[SciPy-dev] Re: [AstroPy] Python version of IDL Astron library
Fernando Perez
Fernando.Perez at colorado.edu
Tue Sep 14 03:24:15 EDT 2004
eric jones wrote:
>>>>2. Matplotlib for all plotting. Try it. You'll like it!
> While I agree, I also appreciate the amount of progress that matplotlib
> has made. In some sense, it takes the pressure off of Chaco. For
> overall development efficiency in the long run, I believe it would have
> been better if the matplotlib energy had gone into Chaco. Perry and the
> STSci team tried though, and didn't make the headway the wished for.
> So, in the short run, I don't think as usable of a tool would have
> resulted as soon -- we just didn't have the resources to coordinate with
> the community over the last year to fix the deficiencies that made it
> difficult for scientist to use.
I've been one of those waiting for chaco since its first announcement, and my
approach was to use Gnuplot2 (IPython's Gnuplot.py extensions) while Chaco
evolved. But this has taken a while, and in the meantime for day to day
scientific use matplotlib has rapidly matured. So I actually think it will
work out for the best in the long run: those of us who need something better
than gnuplot/grace now have a realistic option to switch. I hope it's clear
that I'm NOT bashing Chaco in any way, but those of us who needed high quality
EPS 6 months or a year ago simply couln't wait for it :)
We should not underestimate that having these tools _today_ makes it much
easier to 'sell' python to new scientific users. I've committed effort on
ipython to coexist with matplotlib as efficiently as possible precisely
because I believe this is an important piece of the puzzle.

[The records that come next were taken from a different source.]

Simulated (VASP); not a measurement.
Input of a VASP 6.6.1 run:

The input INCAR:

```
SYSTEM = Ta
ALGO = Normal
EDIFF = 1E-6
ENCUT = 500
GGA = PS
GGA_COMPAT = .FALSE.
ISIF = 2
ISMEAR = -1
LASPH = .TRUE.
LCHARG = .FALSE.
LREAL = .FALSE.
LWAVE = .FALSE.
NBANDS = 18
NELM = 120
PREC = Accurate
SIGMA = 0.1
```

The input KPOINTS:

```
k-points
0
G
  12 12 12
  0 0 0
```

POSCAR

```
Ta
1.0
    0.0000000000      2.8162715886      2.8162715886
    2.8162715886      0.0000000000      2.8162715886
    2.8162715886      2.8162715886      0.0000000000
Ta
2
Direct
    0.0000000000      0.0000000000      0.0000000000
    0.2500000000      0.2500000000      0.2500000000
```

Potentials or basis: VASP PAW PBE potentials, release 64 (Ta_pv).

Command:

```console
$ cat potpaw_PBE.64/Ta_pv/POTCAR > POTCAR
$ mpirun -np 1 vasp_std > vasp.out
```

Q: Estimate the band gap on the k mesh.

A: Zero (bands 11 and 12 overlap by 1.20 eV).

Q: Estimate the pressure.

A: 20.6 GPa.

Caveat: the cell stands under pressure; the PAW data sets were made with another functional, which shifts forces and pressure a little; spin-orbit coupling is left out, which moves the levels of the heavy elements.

Matplotlib's existence also gives Chaco room to breathe and develop as it
needs, at its pace. I'm sure that in the future, useful Chaco/matplotlib
cross-feedback will occur when that makes sense.
Perhaps we all would have wanted J. Hunter to hack on Chaco for the last year.
But at least now we have two viable systems, one which works today and the
other which is building a very solid foundation for the future. I can only
see this as a good thing in the long run.